When a failure occurs, the DBA must ascertain whether recovery is required. It is possible, though not very likely for active databases, that a failure does not impact the integrity of your data. Assuming that recovery is required, the DBA will need to determine what resources (backup copies and log files) are available and how best to perform the needed database recovery. Several questions must be answered to figure out the type and extent of failure. The answers will dictate the steps you take to recover the system.
- What type of failure occurred: media, transaction, or database instance?
- What is the cause of the failure?
- How did the database go down: abort, crash, normal shutdown?

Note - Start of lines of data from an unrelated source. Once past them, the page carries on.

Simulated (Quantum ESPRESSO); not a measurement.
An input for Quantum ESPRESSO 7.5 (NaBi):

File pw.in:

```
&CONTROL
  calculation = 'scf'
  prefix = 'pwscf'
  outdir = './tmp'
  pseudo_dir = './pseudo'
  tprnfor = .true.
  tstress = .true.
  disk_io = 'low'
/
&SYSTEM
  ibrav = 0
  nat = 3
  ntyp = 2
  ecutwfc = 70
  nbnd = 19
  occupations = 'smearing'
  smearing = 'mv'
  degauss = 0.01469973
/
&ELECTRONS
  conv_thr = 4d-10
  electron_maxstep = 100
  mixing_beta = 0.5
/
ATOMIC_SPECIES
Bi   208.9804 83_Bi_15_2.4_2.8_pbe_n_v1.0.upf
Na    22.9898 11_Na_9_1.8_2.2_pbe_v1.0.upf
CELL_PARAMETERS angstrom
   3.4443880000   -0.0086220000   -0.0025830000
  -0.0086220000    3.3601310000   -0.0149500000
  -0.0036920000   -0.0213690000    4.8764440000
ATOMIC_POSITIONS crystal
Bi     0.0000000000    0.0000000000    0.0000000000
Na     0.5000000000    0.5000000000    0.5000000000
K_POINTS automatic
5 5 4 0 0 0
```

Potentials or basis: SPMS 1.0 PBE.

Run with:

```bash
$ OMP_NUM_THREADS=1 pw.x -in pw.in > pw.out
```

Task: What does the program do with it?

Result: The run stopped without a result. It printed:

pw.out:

- Did any operating system errors occur?
- Was the server rebooted?
- Are there any errors in the logs: operating system log, alert log, database logs?
- Was a dump produced?
- Were any trace files generated?
- How critical is the lost data?
- Have you attempted any kind of recovery so far? If so, what steps have already been performed?
- What types of backups exist: full, incremental, both?
- What needs to be recovered: the full database, a tablespace, a single table, an index, or combinations thereof?
- Does your backup strategy support the type of recovery required (recover-to-current vs. point-in-time)?
- If you have cold backups, how was the database shut down when the cold backups were taken?
- Are all of the archived database logs available for recovery?
- Do you have a recent logical backup (EXPORT or UNLOAD)?
- What concurrent activities were running when the system crashed?
- Can you bring the DBMS instance up?
- Can you access the database objects?
- What are your system availability requirements?
- How much data must be recovered?
Additionally, DBMS version migration can impact recoverability. Perhaps, you have migrated to a new version of the DBMS since the last backup was taken, which can cause problems. Sometimes DBMS vendors change the format of data files, image copy backup files or log files, rendering any recovery using the old format impossible or problematic. Perhaps, the new version changed the functionality of the RECOVER utility, such that it could not read older backup files. In either case, the DBA is stuck because there is no valid backup that can be used for recovery. For these reasons, be sure to investigate the particulars of backup and recovery for each new DBMS version before migration, and take new image copy backups after migration if the old backups will be unusable.
Of course, these are just some of the questions that the DBA must be prepared to answer to effectively recover database objects. Additionally, the DBA will need to understand all DBMS-specific details—for example, information on the Oracle rollback segments or how to identify a specific log RBA (relative byte address) for DB2 recovery. When using Microsoft SQL Server, the DBA can select from several recovery models to use for database implementations.
General Steps for Database Object Recovery
At a high level, the following steps are common to most database recoveries:
- Identify the failure. The detection of an outage is usually simple: either the database is not responding to the application or the DBMS has displayed some type of error message. Some problems are more insidious, though, such as a corrupt control file. This type of problem take more skill to identify.
- Analyze the situation. The DBA must analyze the error to determine the cause, type, and scope of the failure. Based on the results of this analysis, the DBA will choose a recovery method. This is usually the most time-consuming recovery task.
- Determine what needs to be recovered. The DBA must determine which database objects (and perhaps other components such as logs) are failing and prepare a recovery script that is appropriate for each component. This task can also consume a significant amount of time, especially for larger systems.
- Identify dependencies between the database objects to be recovered. The failure of one database object can impact other database objects (e.g., indexes and referentially related tables). Loss of data or recovery to a prior point-in-time will most likely affect related database objects.
- Locate the required image copy backup(s). The closer the image copy backup is to the recovery point in time, the shorter amount of time it will take to recover. Keep in mind other factors such as the time it takes to find tapes in the library and the possibility of the tape being located at an off-site location.
- Restore the image copy backup(s). Restoration is accomplished using the database recovery utility or file system recovery command of choice
- Roll forward through the database log(s). To recover to current or to a point in time after the image copy backup was taken, the database logs will need to be processed.
At the very basic level, every database recovery will involve most of these seven steps. However, depending on the situation and the type of recovery requested, certain steps might be eliminated or changed significantly.